Back to the intersex thing for a minute. Traditionally, doctors faced with ambiguous genitalia would make a best guess and surgical corrections would
be performed right away so an infant could be called a boy or a girl, at least by observation. What has happened though is that intersex people have
grown up and turned out to be/feel opposite of the surgical corrections that were performed. There is a huge cry going out to stop these surgical
interventions until a person is cognizant enough to know what gender they feel they are. Again, evidence that anatomy is not necessarily tied to a
person's gender or their sense of self as being one or the other.

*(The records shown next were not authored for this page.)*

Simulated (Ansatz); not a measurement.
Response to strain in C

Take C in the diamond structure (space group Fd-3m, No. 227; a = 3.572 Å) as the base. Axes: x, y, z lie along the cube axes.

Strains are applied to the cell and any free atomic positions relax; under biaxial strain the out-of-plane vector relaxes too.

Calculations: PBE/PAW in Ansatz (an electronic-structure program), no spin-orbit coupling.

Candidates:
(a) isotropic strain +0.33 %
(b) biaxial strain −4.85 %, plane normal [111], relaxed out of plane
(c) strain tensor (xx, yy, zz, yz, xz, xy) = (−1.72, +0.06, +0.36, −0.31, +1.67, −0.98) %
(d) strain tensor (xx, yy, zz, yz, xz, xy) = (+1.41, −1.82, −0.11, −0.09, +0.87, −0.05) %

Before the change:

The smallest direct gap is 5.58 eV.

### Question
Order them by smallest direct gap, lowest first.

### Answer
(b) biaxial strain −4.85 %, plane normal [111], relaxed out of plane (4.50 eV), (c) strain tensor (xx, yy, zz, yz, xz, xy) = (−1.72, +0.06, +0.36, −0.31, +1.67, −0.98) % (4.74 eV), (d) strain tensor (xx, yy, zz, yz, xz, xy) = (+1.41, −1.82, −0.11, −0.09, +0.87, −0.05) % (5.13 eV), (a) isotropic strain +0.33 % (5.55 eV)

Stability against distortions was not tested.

As in your most recent post and your previous one with numbered points, many of the things that seem to bother you are political or sociological
issues. Laws, bathrooms, jails, getting "in your face" and so on are what really appear to be the problems you have rather than the people
themselves.
"Birds of a feather flock together". Communities are formed and bonds are forged between the like minded especially among disenfranchised groups that
have experienced discrimination or misunderstanding. People hate it when the struggle for LGBTQxyz+ rights are compared to the civil rights movement,
the women's emancipation movement and so on but the analogy is valid. Would any of these movements have been successful without some flag waving,
awareness and getting in people's faces and causing a stink about their issues? Probably not and you're probably going to continue to see this from
LGBT communities until their issues are met. Strides have been made and society hasn't collapsed.
I don't want this discussion to be about me but as far as me personally just so you know where I'm coming from, I am not aligned with nor part of the
LGBTQ+ community although I am a supporter and ally and do feel a remote sense of kinship with many. I've had some great fun friendships with gay
guys, lesbians in my closest family and have met maybe 5 trans people in my entire life. ATS is the only platform where I've ever spoken of or
involved myself in trans* related topics but I have done a lot of reading.
I am a 61 year old white cisnormative binary predominantly heterosexual woman (because my vagina tells me so - sigh), a Pastafarian agnostic and
politically somewhere in the middle leaning left. Boy, that's a mouthful but labels and identity seem to be important here? I am open-minded and have
a great deal of compassion and empathy for trans* people and their problems, issues and politics (of which I'm not all completely on-board with) and
did have a small run of my own gender expression issues as a child so fully appreciate and understand the concept and feelings of separation between
gender and sex. I would like people to understand these things better and why I've spent so much time writing all this. If using starred posts is any
indication, I'm falling well short of my goal. Continuing this dialog, that while not meant to be, will probably be considered "in your face" or maybe
even beating a dead horse but is the only thing I can think to do. Probably a completely pointless endeavor but something I still feel important as
part of helping to "deny ignorance" in these matters.